As Zimbabwean Dollar Dies, So Does a Lucrative Career

Zimbabweans struggle to find food and clean water during a raging cholera outbreak, while even burying the dead has become difficult in a devastated economy and unstable political situation.
By Karin Brulliard
Washington Post Foreign Service
Saturday, February 21, 2009

HARARE, Zimbabwe

It was a steamy day, but Kempton Mugova proudly wore a smart sky-blue sport coat, purchased with the hundreds of dollars a day he reaped as a dealer on inflation-racked Zimbabwe's black market for foreign currency.

His was a lucrative but short career. Last month, the government approved the already widespread use of foreign money. That essentially killed the beleaguered Zimbabwean dollar. And Mugova's market.

"It's now different," said Mugova, 22, who dreams of returning to computer classes but instead ekes out a living selling gasoline coupons, cornmeal and dried fish. "At the moment, I'm trying by all means to make money."

Any crisis breeds profiteers. As Zimbabwe's economy eroded in recent years, rendering Zimbabwean dollars scarce and virtually worthless, money traders were among the most prominent. A few merchants and companies continued demanding local cash, even as prices for goods sometimes doubled overnight, but a rising number wanted more stable U.S. dollars or South African rand. So everyone swapped like mad.

Mere months ago, fast-talking dealers swarmed a downtown intersection that serves as a long-distance bus depot called Roadport. They waved handfuls and bagfuls of cash near the Holiday Inn. They turned a parking lot in a Harare suburb into a trading floor that became known as the World Bank.

Now those places are quiet, no shops accept Zimbabwean dollars, and many dealers are broke like most other people in a nation where the United Nations estimates that just 6 percent of the population is formally employed.

"It was an opportunity which has arisen, and we grabbed it," said Mugova's friend Diva, 35, who did not want his last name published for fear of government reprisal. Now back at selling stationery after saving none of his earnings as a dealer, Diva concluded: "We were not thinking too much."

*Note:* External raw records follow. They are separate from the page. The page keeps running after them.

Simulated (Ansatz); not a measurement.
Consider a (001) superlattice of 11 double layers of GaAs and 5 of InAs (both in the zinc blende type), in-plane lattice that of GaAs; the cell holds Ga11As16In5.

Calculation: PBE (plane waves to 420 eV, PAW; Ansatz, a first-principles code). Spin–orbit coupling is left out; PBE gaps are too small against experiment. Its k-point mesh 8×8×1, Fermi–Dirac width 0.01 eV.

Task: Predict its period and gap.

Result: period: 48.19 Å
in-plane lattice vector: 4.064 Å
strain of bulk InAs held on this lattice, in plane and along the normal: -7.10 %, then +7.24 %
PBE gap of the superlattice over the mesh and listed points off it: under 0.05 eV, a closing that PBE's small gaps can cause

The death knell for the Zimbabwean dollar came as it does for currencies in all hyperinflationary markets, said Steve H. Hanke, a professor of applied economics at Johns Hopkins University.

"That is that people just refuse to use the money. It really is a nuisance. So it just disappears on you," said Hanke, who recently wrote an online article for the Cato Institute, where he is a senior fellow, titled "R.I.P. Zimbabwe Dollar."

Officially, Zimbabwe's monthly inflation is an unfathomable 231 million percent. Economists scoff at that figure as far too minute. In November, the last time reliable data were available, Hanke calculated it at 79.6 billion percent and proclaimed Zimbabwe "second place in the world hyperinflation record books" -- surpassed only by Hungary in 1946.